It is estimated that approximately 4,390 poles remain to be coated in the 115kV system. Following the
current plan to coat 714 poles in 2015 (179 115 kV poles and 535 230 kV poles repainting the Lolo –
Oxbow line), it recommended to coat 1000 poles per year for the following five years to complete the
work by 2020. At a total labor and materials cost of $242/pole, this equates to $242,000/year. Beyond
this, regular maintenance and upkeep will only be required, at an unknown amount depending on the
longevity of the coatings. Until better information is obtained, $50k/year for ongoing coating
maintenance is estimated. Performance metrics could be considered to monitor performance of this
program, possibly in terms of % of the system protected, maintenance spending and actual fire damage
costs. As noted in the Outages section, pole fire incidents have dramatically decreased, however
monitoring and adjustment of this program remains a necessity.

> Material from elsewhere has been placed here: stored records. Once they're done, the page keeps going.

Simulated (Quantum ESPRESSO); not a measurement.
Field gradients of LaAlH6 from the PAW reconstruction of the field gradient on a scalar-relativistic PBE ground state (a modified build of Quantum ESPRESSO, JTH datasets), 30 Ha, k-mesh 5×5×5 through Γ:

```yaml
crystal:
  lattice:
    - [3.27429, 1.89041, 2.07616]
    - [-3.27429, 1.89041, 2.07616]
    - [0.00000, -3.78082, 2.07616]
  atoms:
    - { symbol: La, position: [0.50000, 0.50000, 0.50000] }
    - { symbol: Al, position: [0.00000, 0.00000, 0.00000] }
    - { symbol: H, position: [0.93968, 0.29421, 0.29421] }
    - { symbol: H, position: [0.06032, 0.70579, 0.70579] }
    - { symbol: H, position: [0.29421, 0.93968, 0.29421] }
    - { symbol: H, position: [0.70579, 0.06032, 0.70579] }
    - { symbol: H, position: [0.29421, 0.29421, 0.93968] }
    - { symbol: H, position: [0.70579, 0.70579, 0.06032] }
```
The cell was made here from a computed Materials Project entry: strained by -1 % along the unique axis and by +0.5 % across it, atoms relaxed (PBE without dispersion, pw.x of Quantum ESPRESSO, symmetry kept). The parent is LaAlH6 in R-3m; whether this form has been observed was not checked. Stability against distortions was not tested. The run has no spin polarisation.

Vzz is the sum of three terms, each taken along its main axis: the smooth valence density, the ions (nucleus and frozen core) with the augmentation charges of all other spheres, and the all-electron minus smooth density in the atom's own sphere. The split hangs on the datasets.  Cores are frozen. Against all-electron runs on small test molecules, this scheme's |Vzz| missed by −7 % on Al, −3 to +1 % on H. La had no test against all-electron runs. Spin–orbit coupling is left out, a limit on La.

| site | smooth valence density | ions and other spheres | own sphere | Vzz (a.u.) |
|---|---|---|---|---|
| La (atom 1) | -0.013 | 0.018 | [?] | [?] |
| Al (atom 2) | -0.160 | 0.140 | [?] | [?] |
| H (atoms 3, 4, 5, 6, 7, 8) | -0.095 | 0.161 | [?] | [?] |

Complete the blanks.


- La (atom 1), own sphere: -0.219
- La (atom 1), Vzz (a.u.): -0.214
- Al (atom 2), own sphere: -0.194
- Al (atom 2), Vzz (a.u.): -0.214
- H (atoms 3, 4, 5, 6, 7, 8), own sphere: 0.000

See Whicker (2013) for more details and history of this program, which is now administered by the
Transmission Design group.
8. 230kV Foundation Grouting
The Noxon-Pine Creek and Cabinet – Rathdrum 230kV circuits have unique steel structures where the
interface between the steel sleeve in the foundation and above-ground structure requires re-grouting
after approximately 30 years, to avoid destructive corrosion. This work has been completed on the
Noxon-Pine Creek 230kV line. Approximately $250k out of $500k of foundation grouting work on
Cabinet – Rathdrum 230kV was completed through 2014. Another $83k/year is planned through
project completion in 2017.
9. Polymer Insulators
Transmission Line Polymer Insulators (TPI) provide insulation at the connection points for transmission
lines to the supporting structure. Other types of insulators include toughened glass and older porcelain
types. Although no significant problems have been noted on 115kV lines, there were numerous faults
on 230kV lines from 1998 to 2008 attributable to poly insulators causing line outages, and five
mechanical failures that caused the line to fall.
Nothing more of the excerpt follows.